Four Leafed Clovers

Last week I put our big green shamrock on the front door in preparation for Saint Patrick’s Day. (Yes, I do decorate and send cards for Saint Patrick’s Day). And as I was hanging this three-leafed symbol of Ireland and the Trinity, it reminded me of one of my pet peeves. I really don’t like four leafed clovers. You see – they are bogus and claim a power contrary to Christian faith. Some people even think that the four leafed clover and its promise of good luck are synonymous with Saint Patrick’s Day – but this is not the case. There is a huge difference between the “luck” that one promises and the genuine faith the other represents.

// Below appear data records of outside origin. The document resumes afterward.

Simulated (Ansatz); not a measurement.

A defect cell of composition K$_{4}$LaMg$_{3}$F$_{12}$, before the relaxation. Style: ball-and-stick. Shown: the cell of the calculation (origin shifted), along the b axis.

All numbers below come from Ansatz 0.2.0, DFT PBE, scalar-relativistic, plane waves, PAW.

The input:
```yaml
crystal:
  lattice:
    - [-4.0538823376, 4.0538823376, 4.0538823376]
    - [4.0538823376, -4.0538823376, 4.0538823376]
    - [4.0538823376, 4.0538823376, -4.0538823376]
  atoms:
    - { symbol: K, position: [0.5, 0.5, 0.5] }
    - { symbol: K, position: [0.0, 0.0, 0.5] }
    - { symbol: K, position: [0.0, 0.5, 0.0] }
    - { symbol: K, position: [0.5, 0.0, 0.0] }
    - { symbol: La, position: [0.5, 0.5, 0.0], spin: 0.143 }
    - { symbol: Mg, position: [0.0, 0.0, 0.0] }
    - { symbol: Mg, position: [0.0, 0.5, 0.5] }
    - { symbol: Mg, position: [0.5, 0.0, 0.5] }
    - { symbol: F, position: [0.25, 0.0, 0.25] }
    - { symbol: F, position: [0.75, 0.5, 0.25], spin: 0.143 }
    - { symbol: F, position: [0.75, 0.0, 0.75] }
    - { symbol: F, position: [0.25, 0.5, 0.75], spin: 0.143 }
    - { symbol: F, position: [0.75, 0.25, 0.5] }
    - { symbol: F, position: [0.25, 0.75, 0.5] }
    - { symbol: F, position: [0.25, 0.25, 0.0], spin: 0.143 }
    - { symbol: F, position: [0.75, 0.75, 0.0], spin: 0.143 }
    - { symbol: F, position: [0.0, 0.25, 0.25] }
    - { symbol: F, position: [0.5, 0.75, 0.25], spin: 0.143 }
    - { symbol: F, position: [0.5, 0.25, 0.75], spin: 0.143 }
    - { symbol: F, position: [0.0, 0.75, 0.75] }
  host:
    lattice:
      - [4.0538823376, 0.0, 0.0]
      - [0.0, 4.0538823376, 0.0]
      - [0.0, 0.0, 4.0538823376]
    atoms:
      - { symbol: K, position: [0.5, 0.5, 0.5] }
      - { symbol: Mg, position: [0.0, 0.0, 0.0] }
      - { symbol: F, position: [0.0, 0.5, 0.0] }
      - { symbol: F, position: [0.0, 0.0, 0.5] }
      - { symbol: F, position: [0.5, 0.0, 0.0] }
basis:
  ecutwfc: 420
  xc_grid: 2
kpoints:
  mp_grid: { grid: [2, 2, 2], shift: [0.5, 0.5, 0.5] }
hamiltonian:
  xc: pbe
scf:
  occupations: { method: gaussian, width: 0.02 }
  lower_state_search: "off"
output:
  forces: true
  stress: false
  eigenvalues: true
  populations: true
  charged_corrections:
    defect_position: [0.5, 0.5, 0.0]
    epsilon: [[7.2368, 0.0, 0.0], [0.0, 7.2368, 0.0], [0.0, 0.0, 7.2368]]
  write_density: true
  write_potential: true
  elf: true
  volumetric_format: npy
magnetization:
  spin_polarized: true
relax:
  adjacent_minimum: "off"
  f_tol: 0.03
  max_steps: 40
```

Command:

Luck is arbitrary. It is a cosmic game of chance where some people are given a break while others aren’t. With luck, objects are thought to possess some magical power to grant (or take away) fortune or favor. Those who chase luck place their trust in an impersonal, Godless superstition. Interestingly enough, St. Patrick sought to save the Irish people from the darkness of magic and superstition…so he would have never been one to talk of “luck.”

As believers, we understand that we are to place our faith in God – not in some four leafed clover, a rabbit’s foot or any other idol. Our faith isn’t placed in a material object – but in a Person –God’s Son, the Lord Jesus Christ. We trust our lives to God and His Sovereignty – not to chance and superstition.

And the wonderful thing about faith is this – even when we lack faith, Christ comes alongside and teaches it to us. Remember the man in Mark 9 who sought out Jesus to help heal his son. The man first says, “But IF you can do anything, take pity on us and help us.” (vs. 22) The man wasn’t convinced totally that Christ had the power to heal. Jesus’ response is a rebuke – “IF you can?” (meaning – “What do you mean, ‘IF’ I can do something – don’t you know WHO you are talking to here?”) And then Jesus tells the man – “Everything is possible for one who believes.” He was telling the man that faith was the key to opening the heart of God to work in his life. But look at what the man says next – I find myself in the middle of this verse so many times in my life – “I do believe; Help me overcome my unbelief!”

Over and over in Scripture we are promised that if we place our faith and trust in Christ, He will overcome our insurmountable circumstances. But beware – faith isn’t some power we possess – it isn’t some authority we wield to force God to bend to our wishes. Faith is our submitting to God’s will. It is bending our will to come in line with His. It is placing our heart’s desires before His Sovereignty and submitting to His authority.

Again, faith is a far cry from luck. Faith is knowing (not guessing or hoping) that God is Sovereign. Faith is trusting Him with our heart – even when our flesh doesn’t. And our faith is REAL – it isn’t some counterfeit hocus-pocus thing called “luck.”